It was well past lunchtime on a toasty Thursday afternoon. But Island Jerk, located at 1519 Newcastle Street in downtown Brunswick, was packed with hungry customers, excited to place their orders.
Behind the counter, Bernie Gendron was calming bustling from the kitchen to the register to the tables. The owner and baker, Gendron, who also operates Ms. B’s Boozy Cakes, serves up authentic Jamaican cuisine at the location.
The restaurant, which has been open for eight years, has become a local favorite and was even recognized as one of the Top 25 Small Businesses from the Who’s Who in America organization in the fall of 2020.
Over that time, Gendron become a beloved figure, often referred to as Ms. B, who feeds both bellies and souls.
“It’s comfort food,” Gendron says with a smile. “Jamaican food is also food that is good for your body.”
The menus is filled with fresh vegetables and island flavors. Starters include, among other things, coco bread, conch fritters, plantains, and falafel. The entrees include an assortment of meats, chicken, pork, shrimp, fish, as well as tofu that can be prepared in styles like jerk, eschovich, curry, or garlic pan fried. Oxtail is another classic island dish while the sampler trio allows diners to get a taste of a mix of curried meats. There’s also a very popular veggie delight dish that’s a major favorite.

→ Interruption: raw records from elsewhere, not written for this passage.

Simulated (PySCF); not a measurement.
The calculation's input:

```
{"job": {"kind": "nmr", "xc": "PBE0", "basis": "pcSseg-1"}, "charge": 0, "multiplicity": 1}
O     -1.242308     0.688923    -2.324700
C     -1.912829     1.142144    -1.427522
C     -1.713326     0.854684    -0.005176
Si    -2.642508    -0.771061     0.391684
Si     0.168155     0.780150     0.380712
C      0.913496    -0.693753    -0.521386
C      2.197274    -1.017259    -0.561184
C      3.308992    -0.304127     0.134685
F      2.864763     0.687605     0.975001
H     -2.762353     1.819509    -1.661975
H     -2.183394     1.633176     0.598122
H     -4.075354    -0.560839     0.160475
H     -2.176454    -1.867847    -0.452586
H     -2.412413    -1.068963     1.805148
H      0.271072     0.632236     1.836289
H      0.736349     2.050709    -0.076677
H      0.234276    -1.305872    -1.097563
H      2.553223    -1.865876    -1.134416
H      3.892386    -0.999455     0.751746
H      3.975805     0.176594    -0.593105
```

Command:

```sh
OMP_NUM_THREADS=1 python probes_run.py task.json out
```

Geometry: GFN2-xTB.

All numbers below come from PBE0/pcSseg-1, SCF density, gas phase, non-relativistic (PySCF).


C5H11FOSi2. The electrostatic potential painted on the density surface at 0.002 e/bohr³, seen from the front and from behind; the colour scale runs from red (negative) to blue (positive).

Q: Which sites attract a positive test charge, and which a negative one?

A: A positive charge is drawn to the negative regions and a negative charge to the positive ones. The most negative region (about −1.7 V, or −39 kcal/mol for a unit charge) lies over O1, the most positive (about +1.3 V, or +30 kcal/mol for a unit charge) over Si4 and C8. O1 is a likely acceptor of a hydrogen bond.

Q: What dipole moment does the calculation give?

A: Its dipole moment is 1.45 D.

“People really love that one,” Gendron says. “But we have food for everyone here ... including vegetarians, vegans, or those who are gluten free. We even have gluten free cake.”
Regardless of what one selects, everything on the menu is handmade with love right on site. Gendron also sources her ingredients from as many local vendors as possible.
“We like to keep everything as local as we possibly can,” she says. “We like to help other businesses out.”
That helpful attitude is something that is found amongst many of the downtown restaurateurs. Each one is extremely supportive of new neighbors and views the increasing revitalization of the area as beneficial for all.
And that’s certainly how Gendron sees it. “It helps everyone ... it does. Brunswick reminds me of where I grew up in Maine. It was also a small town where everyone supports everyone,” she said.
For Gendron, however, that sense of support extends to those who are in the greatest need. A few years ago, she began a Meals in Reserve program to serve the homeless.
The premise is simple — a diner purchases a meal for themselves and then offers a $5 tax deductible donation that will cover the cost of a meal — Express Jerk Chicken or falafel as well as a bottle of water — for a local homeless person.
“We have about eight people that we feed every day. And people have been very supportive of it. Every single person on this earth deserves to eat. Food is not a luxury,” she says.